Existing algorithms fall into two broad categories, depending on whether the user annotation is given in terms of a scribble or of a bounding box, and supporters of the two approaches have both good reasons to prefer one modality against the other. For example, Wu et al. [3] claim that bounding boxes are the most natural and economical form in terms of the amount of user interaction, and develop a multiple instance learning algorithm that extracts an arbitrary object located inside a tight bounding box at unknown location. Yu et al. [9] also support the bounding-box approach, though their algorithm is different from others in that it does not need bounding boxes tightly enclosing the object of interest, whose production of course increases the annotation burden. They provide an algorithm, based on a Markov Random Field (MRF) energy function, that can handle input bounding box that only loosely covers the foreground object. Xian et al. [10] propose a method which avoids the limitations of existing bounding box methods - region of interest (ROI) based methods, though they need much less user interaction, their performance is sensitive to initial ROI. On the other hand, several researchers, arguing that boundary-based interactive segmentation such as intelligent scissors [8] requires the user to trace the whole boundary of the object, which is usually a time-consuming and tedious process, support scribble-based segmentation. Bai et al. [11], for example, propose a model based on ratio energy function which can be optimized using an iterated graph cut algorithm, which tolerates errors in the user input.

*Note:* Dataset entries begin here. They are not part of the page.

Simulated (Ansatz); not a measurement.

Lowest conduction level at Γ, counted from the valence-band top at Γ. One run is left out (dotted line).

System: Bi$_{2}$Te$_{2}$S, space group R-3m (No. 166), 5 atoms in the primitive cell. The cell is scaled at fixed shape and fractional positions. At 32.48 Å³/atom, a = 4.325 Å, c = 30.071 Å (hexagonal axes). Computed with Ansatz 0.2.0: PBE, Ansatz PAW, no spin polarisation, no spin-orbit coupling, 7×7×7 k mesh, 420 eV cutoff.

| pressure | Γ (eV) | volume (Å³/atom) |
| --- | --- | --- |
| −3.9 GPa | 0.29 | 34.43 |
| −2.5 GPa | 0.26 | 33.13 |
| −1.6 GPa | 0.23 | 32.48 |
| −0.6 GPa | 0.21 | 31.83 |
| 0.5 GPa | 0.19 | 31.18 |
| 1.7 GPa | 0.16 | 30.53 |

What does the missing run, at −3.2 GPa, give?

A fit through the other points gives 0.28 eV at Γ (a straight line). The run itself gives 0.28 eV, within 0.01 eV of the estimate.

In general, the input modality in an interactive segmentation algorithm affects both its accuracy and its ease of use. Existing methods work typically on a single modality and they focus on how to use that input most effectively. However, as noted recently by Jain and Grauman [12], sticking to one annotation form leads to a suboptimal tradeoff between human and machine effort, and they tried to estimate how much user input is required to sufficiently segment a novel input.

In this paper, we propose a novel approach to interactive image segmentation which can deal naturally with any type of input modality and is able to robustly handle noisy annotations on the part of the user. Figure 1 shows an example of how our system works in the presence of different input annotations. Our approach is based on some properties of a parameterized family of quadratic optimization problems related to dominant-set clusters, a well-known generalization of the notion of maximal cliques to edge-weighted graph which have proven to be extremely effective in a variety of computer vision problems, including (automatic) image and video segmentation [13, 14]. In particular, we show that by properly controlling a regularization parameter which determines the structure and the scale of the underlying problem, we are in a position to extract groups of dominant-set clusters which are constrained to contain user-selected elements. We provide bounds that allow us to control this process, which are based on the spectral properties of certain submatrices of the original affinity matrix.

Fig. 1.
figure 1

Left: An input image with different user annotations. Tight bounding box (Tight BB), loose bounding box (Loose BB), a scribble made (only) on the foreground object (Scribbles on FG), scribbles with errors. Right: Results of the proposed algorithm.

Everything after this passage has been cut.